ARTICLE I DEFINITIONS

     1  

ARTICLE II REGISTRATION RIGHTS

     3  

Section 2.01

   Trigger Events      3  

Section 2.02

   Registration Rights      3  

Section 2.03

   Registration Expenses      4  

Section 2.04

   Lapse of Rights      4  

Section 2.05

   Holder Representative as Agent      4  

ARTICLE III MISCELLANEOUS

     5  

Section 3.01

   Term      5  

Section 3.02

   Expenses      5  

Section 3.03

   Notices      5  

Section 3.04

   Assignment; Successors in Interest; No Third-Party Beneficiaries      6  

Section 3.05

   Headings      6  

Section 3.06

   Severability      6  

Section 3.07

   Amendment and Waiver      6  

Section 3.08

   Complete Agreement      6  

Section 3.09

   Counterparts      6  

Section 3.10

   Governing Law; Jurisdiction      7  

Section 3.11

   Further Assurances      7  

Exhibit A - Names and Addresses of the Holders

 

i


REGISTRATION RIGHTS AGREEMENT

This Registration Rights Agreement (this “Agreement”) is made and entered into as of [•], 2019 (the “Effective Date”) by and among The Boston Beer Company, Inc., a Massachusetts corporation (the “Company”), and the individuals/entities identified on Exhibit A hereto (collectively, the “Holders” and, each individually, a “Holder”). The Company and the Holders are sometimes collectively referred to herein as the “Parties” and individually referred to herein as a “Party.”
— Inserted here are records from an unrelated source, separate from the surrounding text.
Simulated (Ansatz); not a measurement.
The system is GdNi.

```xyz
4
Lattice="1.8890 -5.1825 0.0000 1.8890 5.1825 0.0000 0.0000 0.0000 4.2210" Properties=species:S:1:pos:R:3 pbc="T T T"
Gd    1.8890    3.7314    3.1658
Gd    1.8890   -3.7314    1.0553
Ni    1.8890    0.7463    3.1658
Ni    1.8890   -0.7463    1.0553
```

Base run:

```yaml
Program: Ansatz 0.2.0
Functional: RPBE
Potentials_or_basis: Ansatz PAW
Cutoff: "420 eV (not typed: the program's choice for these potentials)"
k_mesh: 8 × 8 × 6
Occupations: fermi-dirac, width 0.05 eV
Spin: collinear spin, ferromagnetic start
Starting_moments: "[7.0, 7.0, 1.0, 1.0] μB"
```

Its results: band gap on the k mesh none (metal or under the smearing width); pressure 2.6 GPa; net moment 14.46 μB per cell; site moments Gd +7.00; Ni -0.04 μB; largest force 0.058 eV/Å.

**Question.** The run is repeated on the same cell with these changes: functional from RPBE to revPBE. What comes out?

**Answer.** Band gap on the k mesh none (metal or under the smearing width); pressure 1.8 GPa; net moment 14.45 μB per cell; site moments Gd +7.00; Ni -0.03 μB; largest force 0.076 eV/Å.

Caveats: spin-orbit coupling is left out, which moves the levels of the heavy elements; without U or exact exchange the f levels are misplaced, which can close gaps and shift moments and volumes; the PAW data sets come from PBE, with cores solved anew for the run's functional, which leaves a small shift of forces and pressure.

WHEREAS, the Parties desire to enter into this Agreement in order for the Company to grant limited registration rights to the Holders in respect of the shares of Class A Common Stock of the Company held by such Holders as further set forth herein;

NOW, THEREFORE, in consideration of the mutual covenants contained herein and other good and valuable consideration, the receipt and sufficiency of which are hereby acknowledged, the Parties agree as follows:

ARTICLE I

DEFINITIONS

Capitalized terms used in this Agreement shall have the following meanings:

Affiliate” of a Person means any other Person that directly, or indirectly through one or more intermediaries, controls or is controlled by, or is under common control with, such Person. The term “control” (including the terms “controlling”, “controlled by” and “under common control with”) means the possession, direct or indirect, of the power to direct or cause the direction of the management and policies of a Person, whether through the ownership of voting securities, by contract, or otherwise.

Agreement” has the meaning set forth in the preamble.

Business Day” means any day, excluding Saturday, Sunday and any other day on which commercial banks in New York, New York are authorized or required by applicable law to close.

Change of Control Event” means the occurrence of any event whereby Mr. C. James Koch, together with his family members and/or Affiliates, ceases to own, in the aggregate, a majority of the issued and outstanding shares of Class B Common Stock of the Company or the Company enters into an agreement or agreements to sell or dispose of, in one or more related transactions, the rights to manufacture and distribute all or substantially all of the Company’s and its Affiliates’ brands.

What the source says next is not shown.